These are the key concepts you need to understand to accurately answer the question.

Understanding Projection Motion
Projection motion refers to the movement of an object thrown or projected into the air, subject to only the acceleration of gravity. It's the basis for analyzing many real-world phenomena, such as the flight of a kicked soccer ball or a dart thrown at a board. In our exercise, the particle is projected at a specific angle, which means we need to consider both horizontal and vertical components of the motion.
  • **Angle of Projection**: The particle in our discussion is projected at a 45° angle. This angle is special because it maximizes the horizontal range for a given velocity.
  • **Horizontal and Vertical Components**: Using trigonometry, the initial velocity vector can be broken down into horizontal and vertical components. These components help us determine the particle's path trajectory.
  • **Gravity's Role**: Gravity only affects the vertical component of the particle's velocity, decreasing it as it rises and increasing it as it falls.
Understanding projection motion allows us to predict the path and behavior of the particle in the air, which is crucial for further calculations like maximum height and angular momentum.

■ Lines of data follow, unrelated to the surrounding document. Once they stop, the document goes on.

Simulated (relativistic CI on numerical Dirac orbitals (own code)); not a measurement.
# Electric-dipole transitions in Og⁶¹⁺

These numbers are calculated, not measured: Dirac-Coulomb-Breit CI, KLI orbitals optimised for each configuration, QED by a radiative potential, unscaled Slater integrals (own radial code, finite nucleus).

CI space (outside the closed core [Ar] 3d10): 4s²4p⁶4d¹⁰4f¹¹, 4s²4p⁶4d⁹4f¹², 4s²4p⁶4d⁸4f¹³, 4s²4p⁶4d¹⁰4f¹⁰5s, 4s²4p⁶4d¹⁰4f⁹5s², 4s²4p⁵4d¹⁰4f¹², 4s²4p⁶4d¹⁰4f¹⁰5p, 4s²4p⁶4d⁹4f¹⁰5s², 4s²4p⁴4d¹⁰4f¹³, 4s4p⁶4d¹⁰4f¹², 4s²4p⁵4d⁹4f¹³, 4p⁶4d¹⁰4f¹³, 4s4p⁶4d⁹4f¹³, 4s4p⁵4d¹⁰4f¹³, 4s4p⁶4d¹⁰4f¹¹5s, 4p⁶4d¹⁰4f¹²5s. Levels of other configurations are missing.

Maximum Height in Projectile Motion
Maximum height is a critical point in projectile motion where the vertical component of velocity becomes zero. At this point, the particle stops going up and starts descending.
  • **Vertical Component Zero**: As the particle reaches its maximum height, gravity has slowed down its vertical motion until it momentarily stops before descending. This is why the velocity component vertically is zero at the maximum height.
  • **Calculating Maximum Height**: The maximum height can be calculated using the formula \[ h = \frac{v^2 \sin^2(\theta)}{2g} \], where \( v \) is the initial velocity, \( \theta \) is the launch angle, and \( g \) is the acceleration due to gravity.
  • **Importance in Angular Momentum**: Knowing the maximum height is vital for calculating angular momentum about the point of projection, as it affects the distance in calculations.
Understanding this helps in predicting and analyzing the particle's motion precisely at various stages of its flight.
The Role of Horizontal Velocity
Horizontal velocity in projection motion describes how fast the particle moves along the horizontal plane. Unlike vertical velocity, it remains constant if air resistance is negligible.
  • **Constant Value**: Since there's no horizontal acceleration in idealized projectile motion, the horizontal velocity remains constant throughout the flight of the particle.
  • **Calculation**: For our particle projected at 45°, the horizontal component of velocity is calculated using \[ v_x = v \cos(45^\circ) = \frac{v}{\sqrt{2}} \].
  • **Relevance to Angular Momentum**: Horizontal velocity is crucial when determining the angular momentum at the maximum height, as it is the only velocity component not equal to zero.
By maintaining focus on horizontal velocity, we understand how far the particle travels horizontally and analyze its motion in terms of both distance and time.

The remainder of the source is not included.